Posted on April 14, 2009 by David Tripp
Cap and Trade for air pollution emissions reductions has a proven track record as an effective tool in reducing pollution – but can it work on CO2? Sulfur dioxide (SO2), perceived in the 1980s as the major air pollution threat, was reduced by 10 million tons over a 10-year period starting in 1990, according to EPA, without extensive delays and litigation associated with other environmental campaigns. How did it work so well? The marketplace, backed by the Clean Air Act, was used to create incentives for companies to reduce their SO2 emissions and earn “credits” for each ton of SO2 eliminated. Those credits could then be sold to other companies which needed more time to meet SO2 Clean Air standards.
How did the overall reductions occur? Using the implementing authority of Title IV of the Clean Air Act, 42 U.S.C. § 7651, successive “Phase-down” reductions of SO2 emissions were required. Under Phase I, (1995) certain large emitters of SO2 were to reduce the concentration of SO2 in their emissions to 2.5 lbs/mm Btu, or less. Later, in Phase II, (2000), all emitters above 75MW capacity were to reduce SO2 emissions to 1.2 lbs/mmBtu, or less. To help incentivize early compliance, and reduce the economic impact on individual companies, the companies making reductions were issued a credit for each ton of emissions reduction, and could apply the credit to use at another unit owned by the company, keep the credit for future use, or sell the credit through a market established by the Chicago Board of Trade. EPA reports that with these incentives, the national total of SO2 air emissions has been reduced by 50% since 1990.

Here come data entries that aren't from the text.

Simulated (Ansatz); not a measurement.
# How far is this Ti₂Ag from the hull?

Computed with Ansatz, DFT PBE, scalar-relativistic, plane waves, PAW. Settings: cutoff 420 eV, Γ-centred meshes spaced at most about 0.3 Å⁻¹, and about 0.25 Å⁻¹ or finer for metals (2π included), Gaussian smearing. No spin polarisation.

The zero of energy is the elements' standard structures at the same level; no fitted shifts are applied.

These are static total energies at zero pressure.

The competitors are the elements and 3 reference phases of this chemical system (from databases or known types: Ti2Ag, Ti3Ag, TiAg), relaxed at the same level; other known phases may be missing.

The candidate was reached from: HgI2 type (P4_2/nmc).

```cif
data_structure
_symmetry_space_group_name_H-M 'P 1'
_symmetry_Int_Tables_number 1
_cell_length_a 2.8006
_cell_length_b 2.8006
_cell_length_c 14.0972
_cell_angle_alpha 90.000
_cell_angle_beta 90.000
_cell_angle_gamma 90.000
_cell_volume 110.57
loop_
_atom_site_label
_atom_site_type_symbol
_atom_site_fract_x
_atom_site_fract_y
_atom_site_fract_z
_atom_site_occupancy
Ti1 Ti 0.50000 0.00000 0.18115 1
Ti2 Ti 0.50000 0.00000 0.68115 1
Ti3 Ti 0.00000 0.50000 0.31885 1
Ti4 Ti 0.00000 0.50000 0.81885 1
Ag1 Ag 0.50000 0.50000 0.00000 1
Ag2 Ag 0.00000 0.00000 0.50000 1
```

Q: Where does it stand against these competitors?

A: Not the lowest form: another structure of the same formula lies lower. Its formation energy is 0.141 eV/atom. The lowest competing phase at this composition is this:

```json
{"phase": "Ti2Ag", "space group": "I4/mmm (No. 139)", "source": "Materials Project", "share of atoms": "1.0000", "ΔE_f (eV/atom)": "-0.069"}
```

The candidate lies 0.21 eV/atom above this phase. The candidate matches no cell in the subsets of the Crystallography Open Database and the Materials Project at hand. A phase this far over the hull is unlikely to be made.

Does President Obama want to reduce CO2? You betcha! In August, 2002, then-Senator Obama proposed a reduction of CO2 from 1990 levels by eighty percent, to occur by 2050. The same goals appeared during the Presidential campaign. This is a very ambitious and potentially costly goal. The Congressional Budget Office has estimated a cost of $15 billion to the national economy over 10 years to meet this ambitious goal, but if certain economic safeguards are used, a deficit reduction savings of $80 billion could occur.
A big change has occurred since then – Obama, as President, has stated Goal Number 1 is to restart the economy. This is a goal shared by nearly all. Congress and the President have begun implementing a stimulus package which would put nearly a trillion dollars into the economy, facing criticism that the debt burden this will place on future investors and generations will frustrate economic recovery. At the same time, Congress and EPA are intent on legislative or administrative action to reduce CO2.
Can Cap and Trade work to reduce CO2 in a money-constrained economy? Political leaders appear to have concluded that CO2 reductions must be implemented quickly, and Cap and Trade may be the most efficient vehicle, and has been shown to work under the Clean Air Act model for SO2 . A more pointed question is whether Cap and Trade for CO2 should be utilized to generate a tax revenue stream to reduce the national deficit. During his March 24, 2009 news conference, Obama made reference to a budget outline he had sent to Congress earlier, which included hundreds of billions of dollars in revenue to the government through implementation of Cap and Trade. This plan was dubbed a “Cap and Tax” approach to CO2 reduction. In the latest development, in a Senate vote on April 2, 2009, 67 members of the Senate voted to require at least 60 votes to adopt any new cap and tax on carbon energy. These political maneuverings appear to emphasize the momentum by Congress, with public support, to adopt some form of Cap and Trade for CO2 that does not become a hidden tax or result in economic dislocations or hardships on a national or wide-scale regional basis.
What are the safeguards needed to implement Cap and Trade, but not damage the economy? Most of these have been identified already:
· Safety valve provisions. National and regional economic disruptions caused by CO2 reduction requirements should be eligible for relief through any new legislation. Loss of jobs, disruption of the potential for job creation or job preservation and similar hardships should be grounds for flexibility on deadlines and enforcement actions.
· Realistic goals should be adopted. President Obama’s earlier proposed eighty percent reduction now may seem more than the country can afford. Congress should adopt more realistic goals, and be prepared in the future to make adjustments if needed.
· Research and development for carbon capture and storage must be accelerated. The stalemate over finding and proving technologies to capture CO2, and to safely sequester CO2 should be addressed in setting national priorities, something akin to the World War II stimulus for factories to supply war material.
· A “Price-Anderson”-style act for risks associated with carbon storage or sequestration should be adopted. Only when developers, investors and financiers learn they can avoid major, long term liability or loss of equity in the event of an unplanned release of CO2, will the markets be encouraged to get behind carbon capture and sequestration.
These are not insolvable problems. Realistic goals, flexibility in the design and implementation of a national Cap and Trade system for CO2, and allowing the market to work as it did for SO2 reductions should reduce CO2 significantly without impeding economic recovery.